The Hug Life: A Dad’s Guide to Forced Affection and Unbreakable Bonds
Alright, fellow parents, gather ‘round. Today, we’re diving into the warm, slightly awkward world of dad hugs. That’s right—I’m talking about the kind of hugs that are mandatory, heartfelt, and occasionally met with the kind of resistance usually reserved for broccoli or bedtime.

Here’s the deal: I’ve started a new thing with Hari and Max. It’s called the Daily Dad Hug™. No, it’s not a new cryptocurrency or a fitness trend. It’s exactly what it sounds like: once a day, no matter what, we stop everything, drop the iPads, and hug it out. No distractions, no squirming (okay, maybe a little squirming), just me, them, and a whole lot of love.

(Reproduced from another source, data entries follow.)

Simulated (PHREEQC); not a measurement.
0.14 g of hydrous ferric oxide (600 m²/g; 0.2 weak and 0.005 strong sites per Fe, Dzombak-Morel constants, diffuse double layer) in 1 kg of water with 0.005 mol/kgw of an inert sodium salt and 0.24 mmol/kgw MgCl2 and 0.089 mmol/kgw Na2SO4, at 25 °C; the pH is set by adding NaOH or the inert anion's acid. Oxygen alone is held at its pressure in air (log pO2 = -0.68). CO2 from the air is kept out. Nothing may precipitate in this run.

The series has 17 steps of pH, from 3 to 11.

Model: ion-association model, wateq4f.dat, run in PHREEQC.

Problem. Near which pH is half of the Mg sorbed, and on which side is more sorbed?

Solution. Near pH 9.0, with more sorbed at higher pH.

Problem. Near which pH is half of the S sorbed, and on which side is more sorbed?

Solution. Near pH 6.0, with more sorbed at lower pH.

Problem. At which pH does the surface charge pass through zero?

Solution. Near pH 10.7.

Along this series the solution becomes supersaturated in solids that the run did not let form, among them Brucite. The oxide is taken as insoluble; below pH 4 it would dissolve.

Now, let me set the scene for you. Picture this: Hari and Max are in the middle of something very important, like building a Lego tower that’s approximately 0.2 seconds away from collapsing or arguing over who gets to be the pet in the Stealth Game (explanation still pending). And then, like a superhero but with less spandex and more dad bod, I swoop in and declare, “It’s hug time!”

Cue the groans.

“Diddums,” (that's one of my many names) Hari whines, dragging out the word like it’s a hostage negotiation. “We’re busy!”

“Yeah,” Max chimes in, because he’s at that age where he thinks agreeing with his brother makes him sound cool. “We’re busy.”

But here’s the thing: I don’t care. I’m the the hug enforcer. I’m stealthy, I’m determined, and I’m not taking no for an answer. Because here’s the secret sauce, folks—this isn’t just about hugs. This is about connection. This is about reminding them that no matter how big they get, no matter how much they roll their eyes at me, they’ll always be my little dudes. And they’ll always be loved. Like, a lot.

Now, I’m not saying it’s always easy. Sometimes, the Daily Dad Hug™ feels less like a Hallmark moment and more like trying to cuddle a pair of feral cats. There’s wriggling. There’s complaining. There’s the occasional accidental elbow to the ribs. But here’s the magic: by the end of it, they’re hugging me back. And not just the kind of hug where they pat me on the back like I’m a coworker they barely know. I’m talking full-on, arms-around-the-neck, genuine hugs.

And let me tell you, those hugs? They’re worth every second of the struggle.

Of course, I’ve had to get creative with my approach. On school mornings (Thursdays and Fridays, specifically—don’t ask, it’s a scheduling thing), I give them the KCN option: Kiss, Cuddle, or Nothing. It’s democracy in action! It’s like a choose-your-own-adventure book, but with less dragons and more dad jokes. Most of the time, they go for the cuddle, because apparently kissing your dad in public is the ultimate embarrassment. (Which, by the way, I find hilarious. Someday, they’ll realize that embarrassing your kids is one of the great joys of parenthood.)

But at home? Oh, at home, we’re a benevolent dictatorship, there’s no KCN. It’s non-negotiable. It’s mandatory. It’s the law. The hug must happen. And you know what? They’re starting to get it. They’re starting to realize that these hugs aren’t just about me being a sappy dad (though, let’s be honest, I am). They’re about keeping our family close, even when life gets busy and chaotic and messy.

So, to all the parents out there: don’t underestimate the power of a good hug. Sure, your kids might act like you’re torturing them. Sure, they might squirm and complain and try to wriggle away. But deep down, they need those hugs just as much as you do. And someday, when they’re all grown up and too cool for school, they’ll look back and remember those moments. They’ll remember the dad who stopped everything, just to remind them how much they’re loved.

And who knows? Maybe they’ll even pass it on to their own kids.

Now, if you’ll excuse me, I need to go track down Hari and Max. It’s 3:47 p.m., and I’m pretty sure I saw them hiding in the laundry room to avoid today’s Daily Dad Hug™.

So stay clingy, parents. And keep hugging.